Frequently Asked Questions about Your Personal Odyssey
Answered by Director Jeanne Cavelos
A number of key elements set Your Personal Odyssey apart from other workshops.
- A unique one-on-one experience combining in-depth lectures, expert feedback, and deep mentoring.
- A workshop customized for you, that moves at your pace, allows you to focus on the areas that will help you most, and responds to your needs.
- An advanced, comprehensive curriculum that covers the elements of fiction writing through intensive lectures, providing the tools and techniques you need to improve. Receiving feedback on your work and learning your weaknesses doesn’t help unless you have the tools to strengthen those areas.
- A single instructor/mentor, Jeanne Cavelos, former senior editor at Bantam Doubleday Dell and winner of the World Fantasy Award, guides you through the entire experience, gaining in-depth knowledge of your work, providing detailed assessments of your strengths and weaknesses, helping you target your weaknesses one by one, and charting your progress.
- Deep mentoring sessions give you the opportunity to ask questions and explore concepts, set learning goals and plans, discuss challenges you’re facing in your writing, brainstorm solutions to story problems, and be supported, helped, and guided through your journey to improve your writing.
- Top writers, editors, and agents serve as guest lecturers and critiquers, providing their own insights, perspectives, and feedback on your work.
- A challenging yet supportive atmosphere focused on helping you improve as much as possible during the program.
- Critiques are designed to maximize their usefulness. You will not be coddled, and you will not be attacked. Critiques are unflinchingly honest, concrete, and detailed.
- Jeanne provides you with an editor’s perspective on your work. Her experience working with many different writers allows her to help you find the best writing process for you.
- Jeanne’s critiques on stories average over 1,500 words, and her line edits and marginal comments on manuscripts are extensive. You will not receive feedback of this depth at other workshops.

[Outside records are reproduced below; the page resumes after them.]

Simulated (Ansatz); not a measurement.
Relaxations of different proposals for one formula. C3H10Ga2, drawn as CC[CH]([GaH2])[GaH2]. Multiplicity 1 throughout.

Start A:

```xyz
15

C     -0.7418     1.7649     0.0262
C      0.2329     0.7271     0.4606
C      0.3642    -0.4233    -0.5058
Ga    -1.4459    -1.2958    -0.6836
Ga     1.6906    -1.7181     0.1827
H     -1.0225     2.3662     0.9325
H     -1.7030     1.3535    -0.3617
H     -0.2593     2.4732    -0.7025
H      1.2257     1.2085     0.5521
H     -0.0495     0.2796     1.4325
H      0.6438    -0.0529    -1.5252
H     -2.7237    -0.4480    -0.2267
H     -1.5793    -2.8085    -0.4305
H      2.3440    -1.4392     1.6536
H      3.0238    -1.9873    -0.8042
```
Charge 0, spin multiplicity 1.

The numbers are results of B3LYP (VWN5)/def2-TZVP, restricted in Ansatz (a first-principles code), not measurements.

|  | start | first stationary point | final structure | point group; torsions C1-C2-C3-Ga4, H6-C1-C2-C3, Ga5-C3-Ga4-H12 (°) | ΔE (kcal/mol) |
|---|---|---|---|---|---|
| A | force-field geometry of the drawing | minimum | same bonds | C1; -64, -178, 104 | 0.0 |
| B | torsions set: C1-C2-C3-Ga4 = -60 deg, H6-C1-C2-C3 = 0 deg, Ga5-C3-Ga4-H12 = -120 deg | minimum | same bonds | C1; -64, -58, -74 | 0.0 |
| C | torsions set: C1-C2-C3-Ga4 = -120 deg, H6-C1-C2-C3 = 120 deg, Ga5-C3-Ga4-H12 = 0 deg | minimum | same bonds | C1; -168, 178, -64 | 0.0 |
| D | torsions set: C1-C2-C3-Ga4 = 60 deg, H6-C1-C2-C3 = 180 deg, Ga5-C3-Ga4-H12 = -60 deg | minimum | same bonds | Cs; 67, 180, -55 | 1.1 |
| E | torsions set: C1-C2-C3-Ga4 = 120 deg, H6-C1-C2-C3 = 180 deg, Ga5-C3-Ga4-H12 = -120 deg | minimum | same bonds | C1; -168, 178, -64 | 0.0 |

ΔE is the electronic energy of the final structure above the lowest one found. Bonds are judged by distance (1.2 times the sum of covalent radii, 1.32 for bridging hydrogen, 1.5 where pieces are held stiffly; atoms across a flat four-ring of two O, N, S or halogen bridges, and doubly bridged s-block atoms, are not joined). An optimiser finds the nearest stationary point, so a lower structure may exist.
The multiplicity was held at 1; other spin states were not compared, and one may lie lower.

- While students are encouraged to work on short fiction, since improvement comes faster that way, students focused only on novels are allowed to work on long fiction.
- Alumni resources, including a mastermind group, a discussion group, a critique group, a newsletter, and an annual one-week workshop, allow you to learn from and interact with graduates who are building major writing careers for themselves. They also help you continue your lifelong odyssey to become the best writer you can be.